Iraq asks Britain (and the US) to leave

IssueNovember 2008
News by Gabriel Carlyle

Britain’s military presence in Basra is “not necessary for maintaining security and control”, Nouri al-Maliki, the Iraqi prime minister, told The Times in an interview that appeared on 13 October. “There might be a need for their experience in training and some technological issues,” he added, “but as a fighting force, I don’t think that is necessary.”

Al-Maliki, a leading figure in Dawa, the Shia party, also noted that the status of Britain’s non-combat forces is also in doubt, as the UN Security Council “mandate” for the occupation forces runs out on 31 December – and Britain has yet to begin negotiating a bilateral “status of forces agreement” (SOFA).

Britain is apparently hoping to base its SOFA on the US version – which has not yet been agreed.

US out by 2011?
The latest (13 October) version of the US-Iraq SOFA, which has not yet been agreed by Iraq’s parliament, states that US combat forces will withdraw from all Iraqi cities, towns and villages “no later than June 30th, 2009” and that “The US forces shall withdraw from Iraqi territories no later than December 31st 2011”.
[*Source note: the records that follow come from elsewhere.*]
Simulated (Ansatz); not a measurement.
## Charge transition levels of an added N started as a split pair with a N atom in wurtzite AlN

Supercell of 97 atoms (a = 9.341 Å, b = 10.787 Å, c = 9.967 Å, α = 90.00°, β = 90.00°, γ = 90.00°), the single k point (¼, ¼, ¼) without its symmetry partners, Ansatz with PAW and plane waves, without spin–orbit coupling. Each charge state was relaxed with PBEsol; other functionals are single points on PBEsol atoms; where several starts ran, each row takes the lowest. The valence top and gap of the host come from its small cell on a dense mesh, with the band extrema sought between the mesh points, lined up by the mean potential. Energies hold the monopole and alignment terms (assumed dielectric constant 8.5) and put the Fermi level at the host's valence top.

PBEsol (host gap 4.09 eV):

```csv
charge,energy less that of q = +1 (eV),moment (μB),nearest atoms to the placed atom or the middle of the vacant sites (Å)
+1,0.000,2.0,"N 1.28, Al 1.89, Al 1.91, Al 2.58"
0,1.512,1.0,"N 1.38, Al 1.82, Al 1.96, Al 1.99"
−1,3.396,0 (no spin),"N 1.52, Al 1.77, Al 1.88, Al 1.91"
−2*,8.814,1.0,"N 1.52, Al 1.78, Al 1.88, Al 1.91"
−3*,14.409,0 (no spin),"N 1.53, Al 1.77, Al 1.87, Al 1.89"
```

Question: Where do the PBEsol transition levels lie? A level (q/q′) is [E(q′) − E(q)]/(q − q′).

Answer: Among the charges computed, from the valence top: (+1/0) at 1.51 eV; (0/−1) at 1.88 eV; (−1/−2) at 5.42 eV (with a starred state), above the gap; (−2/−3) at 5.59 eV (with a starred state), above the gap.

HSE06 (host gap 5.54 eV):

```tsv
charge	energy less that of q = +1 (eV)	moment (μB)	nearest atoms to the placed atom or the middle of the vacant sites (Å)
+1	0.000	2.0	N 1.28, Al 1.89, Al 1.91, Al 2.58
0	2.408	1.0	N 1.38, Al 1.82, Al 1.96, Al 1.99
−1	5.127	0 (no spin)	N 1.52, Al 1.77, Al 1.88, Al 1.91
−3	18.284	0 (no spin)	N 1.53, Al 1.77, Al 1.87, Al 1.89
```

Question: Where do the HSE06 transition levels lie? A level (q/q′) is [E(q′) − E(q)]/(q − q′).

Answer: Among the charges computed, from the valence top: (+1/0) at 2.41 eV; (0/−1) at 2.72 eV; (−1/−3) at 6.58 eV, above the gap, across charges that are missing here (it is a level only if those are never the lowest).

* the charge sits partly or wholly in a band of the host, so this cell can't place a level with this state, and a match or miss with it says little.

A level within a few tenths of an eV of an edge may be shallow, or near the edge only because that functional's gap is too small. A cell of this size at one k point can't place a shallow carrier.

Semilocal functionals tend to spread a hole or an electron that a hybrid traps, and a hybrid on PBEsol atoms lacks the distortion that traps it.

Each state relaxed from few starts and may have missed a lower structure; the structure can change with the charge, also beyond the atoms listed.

This is a significant climb-down from initial US plans (see coverage in PN 2501), but there are some major question marks. As the New York Times explained, the draft states that these “date goals” could be changed “by mutual agreement”, and might be “accelerated or delayed” depending on the ability of the Iraqis to take over the security mission.

On the other hand, even with the new US concessions, it is quite likely that no agreement will be reached by 31 December. Indeed, on 21 October, Iraq’s cabinet reportedly discussed the pact and “unanimously called for changes despite US warnings that time is running out for Baghdad to approve the deal” (AFP, 22 October).

Key concerns include the immunity that would continue to be granted to US forces under almost all practical circumstances (some cosmetic concessions were made in the latest draft) and a concern that the US might press the new Iraqi government to extend the presence of occupation forces. None of this probably means very much in practice – after all, the Iraqi government has had the theoretical right to ask the US to leave since mid-2004 - but it does indicate a significant shift inside Iraq.